Two Hillhouse buildings earmarked for new Jackson School

Two Yale-owned buildings on Hillhouse Avenue in New Haven have been earmarked for the university’s new professional school of global affairs.
Two buildings in early morning light.

T.M. Evans Hall and Steinbach Hall (Photo: Dan Renzetti)

Two Yale-owned buildings on Hillhouse Avenue in New Haven have been earmarked for the university’s new professional school of global affairs, scheduled to open in fall 2022.

The future Jackson School of Global Affairs, now called the Jackson Institute for Global Affairs, will occupy T.M. Evans Hall and Steinbach Hall. Located directly across the street from Horchow Hall, the administrative home of the Jackson Institute, the buildings will provide the new school with much-needed office space for its growing faculty roster.

As we expand the faculty and welcome new classes of students, we are delighted that these buildings will become the home for the Yale Jackson School,” said Pericles Lewis, Yale’s vice president for global strategy and vice provost for academic initiatives.

The two adjacent buildings — which are connected via a basement-level passageway — also feature ample meeting rooms, student study areas, an event space, and several small kitchens. A small courtyard with picnic tables is located between the two houses.

Both buildings are currently being used as office space for academic departments whose permanent spaces, located in Kline Tower, are currently under renovation.

Horchow Hall, a four-story, Civil War-era stone house located at 55 Hillhouse Avenue, at the intersection with Sachem Street, will continue to be occupied by Jackson.

All three buildings are located in the Hillhouse Avenue Historic District, a tree-lined boulevard known for its genteel beauty that runs parallel to Whitney Avenue. Steinbach Hall (#52) was constructed in 1848-49 on the model of an Italian villa. The adjacent T.M. Evans Hall (#56), which was completed 10 years earlier, had been based on a more simplified, boxy Tuscan style. It has undergone significant alterations and additions incorporating an eclectic blend of Egyptian, Renaissance, Greek revival and, Federalist themes.

The Jackson School will take occupancy of the buildings sometime after its official opening.

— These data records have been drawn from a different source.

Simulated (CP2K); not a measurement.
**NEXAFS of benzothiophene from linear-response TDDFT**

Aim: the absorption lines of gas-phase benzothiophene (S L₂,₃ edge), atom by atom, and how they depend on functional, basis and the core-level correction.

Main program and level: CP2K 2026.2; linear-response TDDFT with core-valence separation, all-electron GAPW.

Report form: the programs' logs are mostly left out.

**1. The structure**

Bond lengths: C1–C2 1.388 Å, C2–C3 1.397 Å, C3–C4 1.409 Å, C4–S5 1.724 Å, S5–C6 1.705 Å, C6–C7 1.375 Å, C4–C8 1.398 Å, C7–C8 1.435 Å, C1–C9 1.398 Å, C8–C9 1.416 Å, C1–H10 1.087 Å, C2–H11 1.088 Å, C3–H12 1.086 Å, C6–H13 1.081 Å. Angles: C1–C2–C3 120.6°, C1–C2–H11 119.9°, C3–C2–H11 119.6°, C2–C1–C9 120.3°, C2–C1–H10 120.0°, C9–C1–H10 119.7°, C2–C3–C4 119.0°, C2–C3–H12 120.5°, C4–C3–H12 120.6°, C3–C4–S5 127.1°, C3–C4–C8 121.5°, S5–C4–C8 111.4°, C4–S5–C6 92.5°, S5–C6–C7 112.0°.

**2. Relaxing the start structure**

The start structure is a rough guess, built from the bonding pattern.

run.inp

In April 2019, the Yale Board of Trustees approved the transformation of the Jackson Institute into a school. The Yale Jackson School of Global Affairs will be the first professional school created at Yale since the establishment of the Yale School of Management, which opened in 1976.

Jackson’s transition is well underway. The process of hiring world-class research faculty for the Jackson School has begun, along with fundraising efforts to build the school’s endowment. To date, the university has raised $175 million in gifts and pledges towards its $210 million goal and is on track to meet its goal by the time the school opens in fall 2022.